Tungsten copper composite material is a unique bimetallic composite material composed of immiscible tungsten and copper. It is widely used in high-voltage electrical contacts, electrical machining electrodes, electronic packaging, nuclear fusion, electromagnetic propulsion, and other fields. The development of science and technology and the expansion of new application fields, place higher requirements on the comprehensive performance of tungsten copper composite materials. However, there is still a lack of effective methods and means to make tungsten copper composite materials have high strength, high plasticity, and high conductivity.

In this regard, Professor Song Xiaoyan’s team at Beijing University of Technology proposed an innovative cross-scale multi-level design concept for tungsten copper composite materials. Using SPS Spark Plasma Sintering Technology successfully prepared the self-assembled layered tungsten copper composite materials (SAL W-Cu). Deeply analyze its microstructure, mechanical properties, strengthening and toughening mechanism, and conduction mechanism. The relevant results have just been published in the international authoritative journal Nature Communications. Associate Professor Han Tielong of Beijing University of Technology is the first author and co-corresponding author of this article.

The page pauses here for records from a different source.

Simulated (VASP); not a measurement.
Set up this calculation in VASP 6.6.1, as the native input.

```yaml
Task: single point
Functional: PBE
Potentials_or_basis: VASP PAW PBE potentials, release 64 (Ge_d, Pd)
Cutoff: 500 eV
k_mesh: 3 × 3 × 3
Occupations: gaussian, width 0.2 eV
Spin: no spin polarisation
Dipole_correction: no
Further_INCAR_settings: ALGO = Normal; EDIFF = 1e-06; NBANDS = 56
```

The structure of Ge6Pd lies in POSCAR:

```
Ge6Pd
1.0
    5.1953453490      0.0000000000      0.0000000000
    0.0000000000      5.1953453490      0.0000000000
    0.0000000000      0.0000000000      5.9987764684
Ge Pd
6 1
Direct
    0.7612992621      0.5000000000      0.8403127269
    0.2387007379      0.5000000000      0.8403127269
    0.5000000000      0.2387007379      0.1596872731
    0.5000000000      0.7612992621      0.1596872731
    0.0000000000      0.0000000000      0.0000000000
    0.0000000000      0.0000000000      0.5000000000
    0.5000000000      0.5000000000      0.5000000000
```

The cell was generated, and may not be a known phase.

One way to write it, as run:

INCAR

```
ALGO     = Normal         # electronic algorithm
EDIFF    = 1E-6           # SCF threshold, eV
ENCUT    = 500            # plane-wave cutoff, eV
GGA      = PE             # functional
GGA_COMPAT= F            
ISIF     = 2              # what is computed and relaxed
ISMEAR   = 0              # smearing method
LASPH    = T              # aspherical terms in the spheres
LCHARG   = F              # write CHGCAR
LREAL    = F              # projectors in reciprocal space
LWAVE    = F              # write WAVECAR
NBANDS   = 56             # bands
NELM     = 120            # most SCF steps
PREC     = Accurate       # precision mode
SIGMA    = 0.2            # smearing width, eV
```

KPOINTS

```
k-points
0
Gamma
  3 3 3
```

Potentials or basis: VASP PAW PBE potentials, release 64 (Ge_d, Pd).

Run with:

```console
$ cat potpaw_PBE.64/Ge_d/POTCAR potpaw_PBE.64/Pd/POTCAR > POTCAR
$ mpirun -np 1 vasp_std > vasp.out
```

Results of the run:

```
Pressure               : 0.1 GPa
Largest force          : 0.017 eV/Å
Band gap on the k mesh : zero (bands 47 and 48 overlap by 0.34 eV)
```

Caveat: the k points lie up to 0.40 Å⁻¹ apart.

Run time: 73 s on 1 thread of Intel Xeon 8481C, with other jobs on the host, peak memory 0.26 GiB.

Full-text link: https://www.nature.com/articles/s41467-024-46029-w

The paper first proposed the design concept of a multi-level layered self-organized structure. In the experiment, the author first prepared ultrafine tungsten flakes with high-density dislocation structures by pretreatment. Then by adopting chemical plating uniformly deposited a layer of nano-copper on its surface to prepare a lamellar tungsten-copper composite powder. Load the composite powder into a carbon-carbon composite mold with a diameter of 20mm after hydrogen reduction. Finally, sinter it in our SPS Spark Plasma Sintering Furnace to prepare a multi-level layered tungsten-copper composite material. The sintering temperature used was 960℃, the pressure was 125MPa, and the insulation time was 10min.

Experimental results

The comprehensive performance of the tungsten-copper composite material is also significantly improved compared with the tungsten-copper composite materials prepared by other processes.

Due to the self-organized layered structure, tungsten-copper composite (SAL W-Cu) has significant anisotropy. Therefore, divide the compression performance testing into parallel to the lamellar direction (PD) and perpendicular to the lamellar direction (VD) tests. The compressive yield strength of PD reached 1130MPa, and the compressive yield strength of VD was 1040MPa. This data is almost twice the yield strength of commercial coarse-grained tungsten copper composite materials (~600MPa). In addition, SAL W-Cu has obvious strain-hardening behavior and high damage tolerance, and fracture deformation can reach 14%. This can effectively avoid accidents caused by sudden failure and is conducive to safe design in engineering. More importantly, SAL W-Cu has excellent mechanical properties while maintaining an electrical conductivity of 56%IACS. And a thermal conductivity of up to 242W/K m. This makes its application prospects broader.

This study provides a new design idea and implementation technology for obtaining bimetallic composite materials with excellent comprehensive properties such as high mechanical properties and physical properties. It provides an important reference for solving the problem of preparing high-quality tungsten copper composite materials.